The net-neutrality legislation that prevented Internet Service Providers from charging for more bandwidth was struck down by a court last January. The regulator is currently working on a new set of rules that would limit the interference that companies like Comcast Corporation (NYSE:CMCSA) are allowed to levy on infrastructure, while allowing a certain level of private agreements on bandwidth.

Michael Beckerman, President of The Internet Association, told Reuters that the group was planning a campaign to influence the direction of the new legislation. The executive told the agency that “We’re going to be getting pretty vocal about this issue. It doesn’t make sense anymore to differentiate the way net neutrality applies to mobile and wireline.”

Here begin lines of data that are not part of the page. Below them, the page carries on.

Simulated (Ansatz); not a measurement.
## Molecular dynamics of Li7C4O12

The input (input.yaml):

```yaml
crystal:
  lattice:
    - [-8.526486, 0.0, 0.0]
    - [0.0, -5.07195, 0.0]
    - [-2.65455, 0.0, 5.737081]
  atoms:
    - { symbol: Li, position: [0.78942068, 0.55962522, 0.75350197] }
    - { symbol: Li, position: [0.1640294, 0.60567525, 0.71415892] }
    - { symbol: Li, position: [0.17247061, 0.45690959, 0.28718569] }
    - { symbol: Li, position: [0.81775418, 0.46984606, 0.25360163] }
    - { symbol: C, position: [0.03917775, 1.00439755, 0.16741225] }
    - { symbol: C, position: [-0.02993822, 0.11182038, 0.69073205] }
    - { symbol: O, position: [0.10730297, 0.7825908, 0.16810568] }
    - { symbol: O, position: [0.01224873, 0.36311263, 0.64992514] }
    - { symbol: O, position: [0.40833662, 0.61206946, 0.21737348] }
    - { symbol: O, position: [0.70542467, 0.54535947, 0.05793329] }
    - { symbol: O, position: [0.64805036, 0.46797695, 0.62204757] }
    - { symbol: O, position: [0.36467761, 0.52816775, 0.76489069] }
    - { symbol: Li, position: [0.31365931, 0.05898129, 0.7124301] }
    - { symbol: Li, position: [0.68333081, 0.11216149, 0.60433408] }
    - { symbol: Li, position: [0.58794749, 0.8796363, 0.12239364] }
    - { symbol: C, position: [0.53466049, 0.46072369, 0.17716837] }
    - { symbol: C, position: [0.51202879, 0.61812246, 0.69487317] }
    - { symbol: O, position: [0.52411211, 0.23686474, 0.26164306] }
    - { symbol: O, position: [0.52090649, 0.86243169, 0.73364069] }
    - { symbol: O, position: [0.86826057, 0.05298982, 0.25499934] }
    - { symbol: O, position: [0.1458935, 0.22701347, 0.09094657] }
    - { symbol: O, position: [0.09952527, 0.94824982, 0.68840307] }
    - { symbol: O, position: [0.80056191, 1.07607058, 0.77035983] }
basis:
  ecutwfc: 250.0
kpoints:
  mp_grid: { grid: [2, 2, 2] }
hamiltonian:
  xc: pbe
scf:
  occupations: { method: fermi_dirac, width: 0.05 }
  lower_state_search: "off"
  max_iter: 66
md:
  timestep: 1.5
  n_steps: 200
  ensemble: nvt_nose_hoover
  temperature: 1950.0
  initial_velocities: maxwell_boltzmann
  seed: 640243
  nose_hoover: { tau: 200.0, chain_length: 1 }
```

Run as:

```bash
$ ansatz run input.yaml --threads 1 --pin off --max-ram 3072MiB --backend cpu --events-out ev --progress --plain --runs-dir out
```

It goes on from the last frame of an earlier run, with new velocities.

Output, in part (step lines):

Corporate control hits corporations unequally

Just because a government policy is viewed as pro-corporation doesn’t mean that all corporations benefit. The striking-down of the net-neutrality laws is a boon to internet service providers who are now able to control the flow of data, and charge for the privilege. Any new revenue source must come from somewhere, and in this case it’s the big web properties that are worried they’ll be paying a toll for delivery.

Companies like Netflix Inc (NASDAQ:NFLX), Google Inc (NASDAQ:GOOG), (NASDAQ:GOOGL), and Inc. (NASDAQ:AMZN) are all heavily involved in the distribution of video, one of their most data-heavy uses of the internet. Any allowance for paid bandwidth will affect each of these companies much more heavily than corporations involved in test publishing.

Paying for bandwidth would allow richer companies to ensure delivery of their content is faster than that of competitors making it next to impossible to dislodge properties like YouTube and Netflix, but the structure of the market would likely make the fight more of an arms race. Lining the pockets of service providers while resulting in no comparative benefit at Google Inc (NASDAQ:GOOG) or Netflix Inc (NASDAQ:NFLX).

The fight for the freedom of the internet is not corporations against consumers, it’s a more nuanced field than that. ISPs don’t tend to have as much power in Washington as the large tech companies, and the industries have set themselves against each other in this fight. The result will take a long time to appear as the FCC is currently in the process of collecting public comments on the issue.